August 13, 2012
By Matt Baume
The freedom to marry is poised to take center stage at the Democratic National Convention in September. We’ll take a look at exactly what the Democratic party is proposing. With four states facing major showdowns over marriage this November, advocates are already looking ahead to 2013. And what’s next after a setback for marriage in Hawaii?
It’s really happening: the Democratic National Committee is ready to add marriage equality to the official party platform. This is a huge deal, but it’s not done yet. First, it has to make its way through the Platform Committee in Detroit, which met this past weekend. And then it gets a vote at the Charlotte convention, when the party meets to formally nominate Obama starting September 4th. You can expect marriage to be a major topic of discussion at the Democratic National Convention.
The draft language of the plank says, in part, “We support marriage equality and support the movement to secure equal treatment under law for same-sex couples.” While affirming religious freedom, it goes on, “We oppose discriminatory federal and state constitutional amendments,” and “We support the full repeal of the so-called Defense of Marriage Act.”

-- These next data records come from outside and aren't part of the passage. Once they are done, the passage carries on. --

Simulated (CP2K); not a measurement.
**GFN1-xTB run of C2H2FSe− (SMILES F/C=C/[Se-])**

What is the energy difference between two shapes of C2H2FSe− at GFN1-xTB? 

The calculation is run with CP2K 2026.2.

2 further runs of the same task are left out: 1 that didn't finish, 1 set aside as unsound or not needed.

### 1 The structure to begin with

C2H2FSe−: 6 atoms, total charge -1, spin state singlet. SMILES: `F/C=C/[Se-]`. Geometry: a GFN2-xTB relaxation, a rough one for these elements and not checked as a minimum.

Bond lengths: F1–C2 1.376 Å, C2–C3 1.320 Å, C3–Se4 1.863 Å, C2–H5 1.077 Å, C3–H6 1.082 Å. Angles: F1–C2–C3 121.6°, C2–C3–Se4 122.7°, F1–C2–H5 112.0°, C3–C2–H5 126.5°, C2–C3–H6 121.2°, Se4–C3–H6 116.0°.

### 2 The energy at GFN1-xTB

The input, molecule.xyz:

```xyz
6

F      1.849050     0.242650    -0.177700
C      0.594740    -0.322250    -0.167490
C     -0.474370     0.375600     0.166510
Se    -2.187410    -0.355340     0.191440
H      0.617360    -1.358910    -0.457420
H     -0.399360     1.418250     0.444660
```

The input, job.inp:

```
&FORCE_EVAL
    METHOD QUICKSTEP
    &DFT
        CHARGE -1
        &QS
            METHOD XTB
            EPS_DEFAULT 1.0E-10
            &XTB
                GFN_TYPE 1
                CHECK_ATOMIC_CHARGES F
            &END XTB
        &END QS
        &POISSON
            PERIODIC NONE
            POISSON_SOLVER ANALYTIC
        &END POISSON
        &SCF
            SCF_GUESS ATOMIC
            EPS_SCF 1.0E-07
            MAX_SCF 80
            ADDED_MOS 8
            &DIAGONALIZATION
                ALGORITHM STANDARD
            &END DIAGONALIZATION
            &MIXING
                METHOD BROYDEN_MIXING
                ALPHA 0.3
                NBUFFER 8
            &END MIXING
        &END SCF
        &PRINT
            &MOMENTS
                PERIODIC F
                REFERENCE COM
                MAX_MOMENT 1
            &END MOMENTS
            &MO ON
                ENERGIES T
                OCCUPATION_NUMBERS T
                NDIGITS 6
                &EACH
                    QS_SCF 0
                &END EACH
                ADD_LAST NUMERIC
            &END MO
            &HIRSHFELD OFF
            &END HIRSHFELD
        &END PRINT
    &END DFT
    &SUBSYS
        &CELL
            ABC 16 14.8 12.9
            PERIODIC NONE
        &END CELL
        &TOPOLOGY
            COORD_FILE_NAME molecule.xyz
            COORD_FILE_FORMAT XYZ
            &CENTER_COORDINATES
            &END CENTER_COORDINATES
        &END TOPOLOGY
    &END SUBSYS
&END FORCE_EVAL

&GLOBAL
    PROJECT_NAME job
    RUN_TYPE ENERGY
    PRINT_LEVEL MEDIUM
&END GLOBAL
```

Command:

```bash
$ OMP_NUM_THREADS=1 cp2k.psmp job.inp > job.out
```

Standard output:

This move by the Democratic Party reflects a national mainstreaming of marriage equality. This is no longer a divisive wedge issue for Democrats — over a dozen national polls show that a majority of Americans support the freedom to marry.
Our growing support will have its next major test in November, when Washington, Maine, Maryland, and Minnesota put marriage equality up to a vote. If you live in those states, now is the time to get involved. And if you don’t, you probably know someone who does. Make sure you talk to them about why the freedom to marry is so important.
Looking ahead, Delaware might be the next state to push for marriage equality. Governor Jack Markell was a backer of last year’s successful effort to enact civil unions. This week he told reporters that he supports efforts to upgrade the state to full marriage recognition in 2013.
There was a setback in Hawaii this week, with a federal judge upholding the state’s ban on gay and lesbian couples getting married. Advocates for equality, including Governor Neil Abercrombie, plan to appeal the ruling to the Ninth Circuit Court of Appeals. Earlier this year, that ruled in AFER’s case that Proposition 8 is unconstitutional.
And as AFER’s case continues its progress to the Supreme Court of the United States, the Prop 8 proponents have been dealt another setback. This time, it’s a proposed fine of nearly fifty thousand dollars for eighteen counts of improper campaign finance reporting.